I have an issue with my Pi 4 where it seems the networking crashes at some point. The pi still runs but network is unreachable. I tried setting the ping command in my watchdog.conf but I am getting an error watchdog: error opening socket (Operation not permitted)
Hardware: Pi 4 8GB
OS: Raspberry Pi OS Lite (64-bit)
Watchdog version: 5.16
My watchdog.conf:
# ====================================================================
# Configuration for the watchdog daemon. For more information on the
# parameters in this file use the command 'man watchdog.conf'
# ====================================================================
# =================== The hardware timer settings ====================
#
# For this daemon to be effective it really needs some hardware timer
# to back up any reboot actions. If you have a server then see if it
# has IPMI support. Otherwise for Intel-based machines try the iTCO_wdt
# module, otherwise (or if that fails) then see if any of the following
# module load and work:
#
# it87_wdt it8712f_wdt w83627hf_wdt w83877f_wdt w83977f_wdt
#
# If all else fails then 'softdog' is better than no timer at all!
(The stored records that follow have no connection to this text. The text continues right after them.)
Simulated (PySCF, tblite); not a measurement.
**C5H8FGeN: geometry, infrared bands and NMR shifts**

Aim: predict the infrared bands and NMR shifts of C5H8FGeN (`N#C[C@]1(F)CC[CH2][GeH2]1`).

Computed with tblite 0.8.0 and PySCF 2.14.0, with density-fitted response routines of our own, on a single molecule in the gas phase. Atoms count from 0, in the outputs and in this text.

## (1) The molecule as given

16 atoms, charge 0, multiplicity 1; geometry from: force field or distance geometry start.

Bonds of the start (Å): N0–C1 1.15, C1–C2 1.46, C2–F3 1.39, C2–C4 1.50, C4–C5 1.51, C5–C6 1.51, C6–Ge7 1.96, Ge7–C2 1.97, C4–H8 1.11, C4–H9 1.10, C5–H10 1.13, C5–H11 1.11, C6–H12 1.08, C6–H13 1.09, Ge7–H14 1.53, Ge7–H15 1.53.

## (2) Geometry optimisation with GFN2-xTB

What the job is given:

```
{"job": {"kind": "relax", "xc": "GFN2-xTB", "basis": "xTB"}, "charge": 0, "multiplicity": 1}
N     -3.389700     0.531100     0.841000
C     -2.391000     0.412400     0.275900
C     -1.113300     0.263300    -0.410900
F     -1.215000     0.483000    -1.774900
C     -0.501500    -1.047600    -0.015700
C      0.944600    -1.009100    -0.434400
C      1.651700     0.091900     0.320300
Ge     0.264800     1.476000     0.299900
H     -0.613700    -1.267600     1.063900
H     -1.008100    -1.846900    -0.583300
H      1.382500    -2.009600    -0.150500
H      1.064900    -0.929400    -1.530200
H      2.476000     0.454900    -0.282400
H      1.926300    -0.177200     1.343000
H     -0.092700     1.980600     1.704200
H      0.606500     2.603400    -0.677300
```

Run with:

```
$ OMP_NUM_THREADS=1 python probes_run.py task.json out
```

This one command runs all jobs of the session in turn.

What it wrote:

# Or work your way through the modules listed under:
#
# /lib/modules/`uname -r`/kernel/drivers/watchdog/
#
# To see if they load, present /dev/watchdog, and are capable of
# resetting the system on time-out.
# Uncomment this to use the watchdog device driver access "file".
#verbose=yes
watchdog-device = /dev/watchdog
# Uncomment and edit this line for hardware timeout values that differ
# from the default of one minute.
watchdog-timeout = 15
# If your watchdog trips by itself when the first timeout interval
# elapses then try uncommenting the line below and changing the
# value to 'yes'.
#watchdog-refresh-use-settimeout = auto
# If you have a buggy watchdog device (e.g. some IPMI implementations)
# try uncommenting this line and setting it to 'yes'.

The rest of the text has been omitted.